Where have the past few months gone?!?! Since August we have:
~moved out of our house
~refinished the hardwood floors in grandparents house
~moved into grandparents house
~started homeschooling again
~Sawyer broke his arm and we have made multiple trips to a specialist weekly for the past couple of months
~I went on a Walk to Emmaus
~we are preparing the walls to prime and paint
That is it in a nutshell. We are busy, but we have peace in our new temporary home until the Lord shows us where to go. About a month ago I was crying out to God about how hard this year has been (it has been the hardest year in my adult life) and I felt like the Holy Spirit said, "Stop saying that." Proverbs 18:21 came to mind, "Death and life are in the power of the tongue, and they who indulge in it shall eat the fruit of it [for death or life]." I yelled in my car (I don't normally do this and if you knew me in real life you would crack up because I am a generally quiet person), "THE REST OF 2011 IS A GOOD YEAR!" I really felt like something broke off of me at that point. A weight had been lifted and I have had so much peace. There is power in our words. Our words can change things for bad or good. The boys are SO HAPPY homeschooling and the rest of our year is great. Instead of me thinking, "what in the world is going to happen next?" I am excited for the holidays.

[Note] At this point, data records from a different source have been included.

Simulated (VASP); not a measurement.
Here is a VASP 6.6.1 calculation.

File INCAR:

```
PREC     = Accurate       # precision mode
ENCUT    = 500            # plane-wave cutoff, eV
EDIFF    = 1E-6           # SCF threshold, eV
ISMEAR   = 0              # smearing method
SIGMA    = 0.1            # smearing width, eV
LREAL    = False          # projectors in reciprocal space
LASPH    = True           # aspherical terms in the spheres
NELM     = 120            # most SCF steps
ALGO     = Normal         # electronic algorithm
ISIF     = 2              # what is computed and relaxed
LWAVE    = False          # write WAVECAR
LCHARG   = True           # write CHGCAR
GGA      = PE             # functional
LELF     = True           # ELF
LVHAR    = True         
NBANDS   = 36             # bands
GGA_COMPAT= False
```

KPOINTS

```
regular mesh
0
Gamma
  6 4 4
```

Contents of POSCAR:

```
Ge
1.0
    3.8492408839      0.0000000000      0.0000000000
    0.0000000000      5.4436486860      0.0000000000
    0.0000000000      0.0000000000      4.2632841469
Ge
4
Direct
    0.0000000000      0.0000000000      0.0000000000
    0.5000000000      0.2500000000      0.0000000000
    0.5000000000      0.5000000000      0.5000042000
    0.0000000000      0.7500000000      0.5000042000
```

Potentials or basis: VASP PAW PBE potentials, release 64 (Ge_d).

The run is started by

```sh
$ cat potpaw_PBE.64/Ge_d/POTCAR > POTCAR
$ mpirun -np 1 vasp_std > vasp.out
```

I haven't shared publicly some of the major trials our family has been through this year, but I will update where He has us now.
You know that there are so many times in our life that we want to go from A to Z but skip all of the letters in between and I have just been thanking the Lord for the process because if I had just skipped to Z, I don't think I could have handled it. God knows what He is doing. Every situation is a growing situation. I recently learned that being perfect is not what we have made it to be. In Hebrew being perfect means to grow in maturity daily in the Lord. That really set me free from me trying to "be perfect". The perfect mom, the perfect wife, who could do no wrong, etc. But I can be perfect in the Hebrew definition. Praise the Lord!
When I look back 8 months ago I didn't know how we were going to survive this trial. Thank you Lord for the process. I have a deeper and different trust than I had before in the Lord. I am not afraid for bad things to happen. I know that our children have watched us through this and they have seen me cry more than ever, but they have also seen me relax and not be so paranoid about things which has given them an opportunity to grow into the mighty men of God they are becoming. I am learning to not have worst fears.
Something that brought healing to my husband and I was going on a "Walk to Emmaus". It is a worldwide ministry. You need to sponsored by someone who has already gone on a "walk". We have always heard it is best if the husband goes first and then the wife, and after going I agree with that. You don't really know what is going to happen. It is like a Christmas present that everyone knows that you are getting except you. You don't have a cell phone or a watch and it lasts for three days. I have known a lot of people who have gone through the years since we have one so close to our town, and I have heard the same thing over and over....God meets YOU exactly where YOU are at spiritually, emotionally, etc. There is no agenda. There is so much prayer that surrounds this. People are praying long before you even know you are going. When you go it is your divine appointment. It is really amazing. Each of us going brought so much healing to our family and to ourselves.
I am hoping to be able to write more frequently now that we are getting more settled.